Sunday, 8 November 2015

200 Pages

I had a wobble yesterday. Emotional wobbles are par for the course. The physical ones are avoidable if only cake and wine weren't so darn tasty.

We're a half term through the autumn and I want to do a status check to make sure we're on track. With the National Curriculum in front of me I had a sudden overwhelming feeling of wanting to do anything else but drag myself kicking and screaming through the 200+ pages. I loaded the dishwasher, made toffee apples, put away the washing, emptied the bin.

The curriculum was still there.

It's overwhelming because the expectations laid out are high but entire topics are represented in a brief sentence : description of method is low. And thank goodness. Imagine if the government produced a document telling teachers how to teach; now that would be a long, pointless document. Uproar would ensue.

The NC is like a cook book which has a picture of a really yummy ... well let's say cake ... with a list of ingredients alongside but no quantities or instructions, just the occasional hint. You know what you want to aim for, you know what you need, but the magic is in how you actually put it together.

Like baking, some topics will flop. You'll overdo some until they're unpalatable. You'll get quantities wrong and they take too long. Some just won't be to the tastes of your very discerning diners and they simply won't like them. We don't all love coffee cake.

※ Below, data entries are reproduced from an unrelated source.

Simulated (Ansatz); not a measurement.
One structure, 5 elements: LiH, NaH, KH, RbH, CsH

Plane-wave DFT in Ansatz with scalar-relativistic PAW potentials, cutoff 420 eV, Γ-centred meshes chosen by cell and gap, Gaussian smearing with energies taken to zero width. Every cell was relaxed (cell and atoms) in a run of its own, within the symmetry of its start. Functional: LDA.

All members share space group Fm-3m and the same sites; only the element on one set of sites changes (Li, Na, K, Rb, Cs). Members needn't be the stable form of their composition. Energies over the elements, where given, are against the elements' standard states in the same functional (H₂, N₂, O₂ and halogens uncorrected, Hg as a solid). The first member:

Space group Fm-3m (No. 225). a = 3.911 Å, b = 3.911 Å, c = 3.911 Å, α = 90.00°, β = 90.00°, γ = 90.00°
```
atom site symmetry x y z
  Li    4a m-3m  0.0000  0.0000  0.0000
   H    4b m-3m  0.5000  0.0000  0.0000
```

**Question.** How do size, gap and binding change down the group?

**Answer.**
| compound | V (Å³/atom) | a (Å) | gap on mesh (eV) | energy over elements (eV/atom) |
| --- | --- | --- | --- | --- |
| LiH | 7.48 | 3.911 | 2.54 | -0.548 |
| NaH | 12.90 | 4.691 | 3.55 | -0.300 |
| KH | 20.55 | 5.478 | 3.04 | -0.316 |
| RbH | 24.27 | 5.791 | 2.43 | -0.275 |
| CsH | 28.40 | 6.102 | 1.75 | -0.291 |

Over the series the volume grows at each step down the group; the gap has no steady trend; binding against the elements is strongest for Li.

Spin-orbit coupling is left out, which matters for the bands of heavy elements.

So as a lone ranger how do you begin to break down the NC to extract something useful? The most important thing is to ditch what you don't need.

Step 1 : Read then ditch sections 1-6 and the contents pages.

Step 2 : Hop to the subjects at the end (everything except English, Maths and Science). Focus on one key stage (KS2 for us). Read the KS1 sections and if you're happy KS1 attainment targets are met, ditch.

Step 3 : Back into English, Maths and Science - put the appendices for English and Maths to one side, useful for your reference but no need to be overwhelmed here.
Note: the terminology and spelling lists from the appendices make good check lists.

Step 4 : Consider current academic level, not just school year. Remove the key stage/years you're not interested in for all subjects.

Step 5 : Read the introduction to each subject, absorb and discard.You should now be left with the relevant programmes of study.

If you're feeling really confident then you can get rid of the guidance sections so that you're left with the nuts and bolts (statutory requirements) for each subject, which will probably number around 20 pages in total.